Ronald E. Carrington | 11/15/2018, 6 a.m.
This school year, the majority of Richmond Public Schools students are present and accounted for each school day. Harry Hughes, …

This school year, the majority of Richmond Public Schools students are present and accounted for each school day.

Harry Hughes, chief of schools, reported during the Nov. 5 Richmond School Board meeting that the rate of RPS students missing school has decreased since the beginning of the school year.

Mr. Hughes’ presentation compared 2017 and 2018 data on student absences from the first 40 days of the school year.

“The chronic absenteeism rate has dropped from 16 percent to 14 percent, representing roughly 593 fewer chronically absent students,” Mr. Hughes informed the board.

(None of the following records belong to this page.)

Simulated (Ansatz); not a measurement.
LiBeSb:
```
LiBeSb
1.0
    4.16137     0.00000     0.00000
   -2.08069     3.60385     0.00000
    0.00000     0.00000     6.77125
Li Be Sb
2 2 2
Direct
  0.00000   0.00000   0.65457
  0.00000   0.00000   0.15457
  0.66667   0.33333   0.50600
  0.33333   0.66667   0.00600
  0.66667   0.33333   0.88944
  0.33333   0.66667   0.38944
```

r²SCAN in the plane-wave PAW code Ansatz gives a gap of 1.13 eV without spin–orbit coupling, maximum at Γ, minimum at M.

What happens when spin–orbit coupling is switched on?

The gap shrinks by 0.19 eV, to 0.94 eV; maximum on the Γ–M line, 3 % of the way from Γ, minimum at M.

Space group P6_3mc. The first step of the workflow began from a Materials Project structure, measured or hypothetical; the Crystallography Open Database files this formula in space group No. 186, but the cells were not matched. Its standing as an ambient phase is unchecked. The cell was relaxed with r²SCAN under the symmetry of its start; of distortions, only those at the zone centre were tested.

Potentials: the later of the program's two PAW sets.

Although the numbers are an early sign of improvement and a decline in chronic absenteeism, it is also one of the criteria used by the Virginia Department of Education in determining a school’s accreditation this year.

Also added to the measure for full accreditation are graduation and dropout rates, particularly at the high school level.

A school’s chronic absenteeism rate cannot be higher than 15 percent to be fully accredited.

RPS has three key challenges identified by Mr. Hughes: Transportation for homeless students in shelters and short-term motel placements across the city, suspensions and over-age and under-credited students.

Mr. Hughes said RPS needs to rethink suspension policies related to the “waiting period” between a student being referred for a suspension and the actual days of suspension that can be a delay of days, if not weeks, which only increases the chronic absenteeism rate.

VDOE data released in October shows that 20 percent of RPS students — one in five — are chronically absent at the high school and middle school levels. They are among the highest levels in Virginia.

Looking at all 44 public schools in Richmond, especially non-specialty high schools, Armstrong High School shows 34 percent of its students missed more than 10 percent of school, the district’s worst chronic absentee rate.

The latter is addressed in the Dreams4RPS, which was approved by the School Board in September, stating that schools should develop and implement “out of the box” learning and leadership experiences, trade-based and apprenticeship-based programs.

According to the data, Martin Luther King Jr. Middle School has the highest improvement rate with just 12 percent of students being chronically absent this year compared with 20 percent last year.

All schools have launched an “Attendance Team” that meets regularly to identify and discuss students at risk of being chronically absent, maintains a database of these students, tracks the reasons for student absences and outlines steps school personnel have taken to intervene.

“Attendance officers have been required to set attendance goals around their caseload of students and are reviewed by my office,” Mr. Hughes told the board.

Richmond’s five comprehensive high schools have the lowest graduation rates, according to the state’s Education Trust report issued earlier this year.

By contrast, virtually all students at the city’s specialty high schools — Open, Richmond Community and Franklin Military Academy — have low absentee rates and the students graduated on time.

In any event, Mr. Hughes said, “We still have a long way to go.”